Back in December 2013 I reviewed Karl Ove Knausgaard’s “My
Struggle – Book One, A Death In The Family” and spoke highly of his attention
to the most trivial of details, the minutiae which makes up our daily existence.
How often does a novel go into such triviality? Of course taking three pages to
describe the ordering of a takeaway cup of coffee could be considered
frustrating, but when you’re struggling with the reasons for existence it could
well be the minor details which shape the person we are. A “novel” which
constantly reads like an open sore of a biography, how on earth is it so
gripping?
Book two of Karl Ove’s six book series, moves from his
struggle with his father’s death from alcoholism to his move from Norway to
Sweden and his falling in love and having children. My edition is 573 pages and
basically starts and ends with our writer taking his children to a broken down
fair ground, but it is the flashbacks to how his children came into being and
his reactions to becoming a family man that is the real story here. Or the
story of Karl Ove’s struggle to just be a good person is probably more to the
point.
His relationship and discussions with his friend Geir give
us detail as to how Karl Ove verbalises his struggles. His friend’s jealousy of
Karl Ove’s writing ability, for example:
“Technical? Technical” Easy for
you to say, that is. You can spend twenty pages describing a trip to the
bathroom and hold your readers spellbound. How many people do you think can do
that? How many writers would not have done that if only they could? Why do you
think people spend their time touching up their modernist poems, with three
words on each page? It’s because they have no other option. After all these
years surely you must understand that, for Christ’s sake. If they could have,
they would have. You can, and you don’t appreciate it. It means nothing to you,
and you would rather be clever and write in an essayistic style. But everyone
can write essays! It’s the easiest thing in the world.”
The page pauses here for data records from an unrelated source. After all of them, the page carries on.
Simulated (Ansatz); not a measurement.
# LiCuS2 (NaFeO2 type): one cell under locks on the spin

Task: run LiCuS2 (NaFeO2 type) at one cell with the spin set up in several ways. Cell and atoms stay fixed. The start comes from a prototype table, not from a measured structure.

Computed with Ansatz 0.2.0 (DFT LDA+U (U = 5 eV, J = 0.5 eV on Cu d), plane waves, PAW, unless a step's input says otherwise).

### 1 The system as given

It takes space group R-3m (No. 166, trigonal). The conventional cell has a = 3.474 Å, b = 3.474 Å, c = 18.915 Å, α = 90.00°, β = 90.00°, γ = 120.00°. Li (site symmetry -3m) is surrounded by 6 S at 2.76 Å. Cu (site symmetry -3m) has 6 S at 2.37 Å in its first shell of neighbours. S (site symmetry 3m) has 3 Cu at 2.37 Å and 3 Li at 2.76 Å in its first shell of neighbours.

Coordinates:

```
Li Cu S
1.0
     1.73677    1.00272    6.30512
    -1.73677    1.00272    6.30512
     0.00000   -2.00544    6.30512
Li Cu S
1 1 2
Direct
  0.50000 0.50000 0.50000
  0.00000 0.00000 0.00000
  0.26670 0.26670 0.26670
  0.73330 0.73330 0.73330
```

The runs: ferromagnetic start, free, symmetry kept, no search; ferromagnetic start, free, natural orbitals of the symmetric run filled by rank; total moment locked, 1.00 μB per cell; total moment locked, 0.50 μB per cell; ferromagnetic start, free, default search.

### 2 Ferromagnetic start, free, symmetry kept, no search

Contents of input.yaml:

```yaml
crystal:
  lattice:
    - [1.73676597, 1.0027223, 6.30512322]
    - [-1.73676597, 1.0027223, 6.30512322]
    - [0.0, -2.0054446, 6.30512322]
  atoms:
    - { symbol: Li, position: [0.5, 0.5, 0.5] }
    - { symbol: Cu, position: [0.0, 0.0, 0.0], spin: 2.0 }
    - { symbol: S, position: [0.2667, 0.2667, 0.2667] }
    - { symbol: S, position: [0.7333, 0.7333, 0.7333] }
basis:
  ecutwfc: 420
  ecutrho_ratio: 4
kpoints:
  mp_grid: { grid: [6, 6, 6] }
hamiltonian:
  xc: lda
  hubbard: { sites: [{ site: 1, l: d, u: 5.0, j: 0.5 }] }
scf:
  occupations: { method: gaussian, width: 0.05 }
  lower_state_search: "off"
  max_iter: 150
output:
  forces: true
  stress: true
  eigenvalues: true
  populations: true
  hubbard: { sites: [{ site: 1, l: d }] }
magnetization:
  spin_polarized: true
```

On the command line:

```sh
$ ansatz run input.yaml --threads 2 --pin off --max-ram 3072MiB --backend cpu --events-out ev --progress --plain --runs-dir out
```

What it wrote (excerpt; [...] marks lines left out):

How does an ordinary man, who thinks he has limited writing
ability, who believes he is a poor father, son, brother and partner, fall in
love and then come to terms with the imposition this places on his writing
career?
Then I met Linda and the sun
rose.
I can’t find a better way to
express it. The sun rose in my life. At first, as dawn breaking on the horizon,
almost as if to say, this is where you have to look. Then came the first rays
of sunshine, everything became clearer, lighter, more alive, and I became
happier and happier, and then it hung in the sky of my life and shone and shone
and shone.
Such a struggle,, as we turn each page we are drawn into Karl
Ove’s need for acceptance, need to define himself, need to write a truly
memorable book.
That was where I had to go, to
the essence, to the inner core of human existence. If it took forty years, so
be it, it took forty years. But I should never lose sight of it, never forget
it, that was where I was going.
There, there, there.
Amazingly as a reader you are reading about his struggle to
write a novel (which in fact you have already read – if you’ve read Book One of
course) and you are actually further down the path of his struggles as you’re
now reading book two, but of course this is written as part of his development.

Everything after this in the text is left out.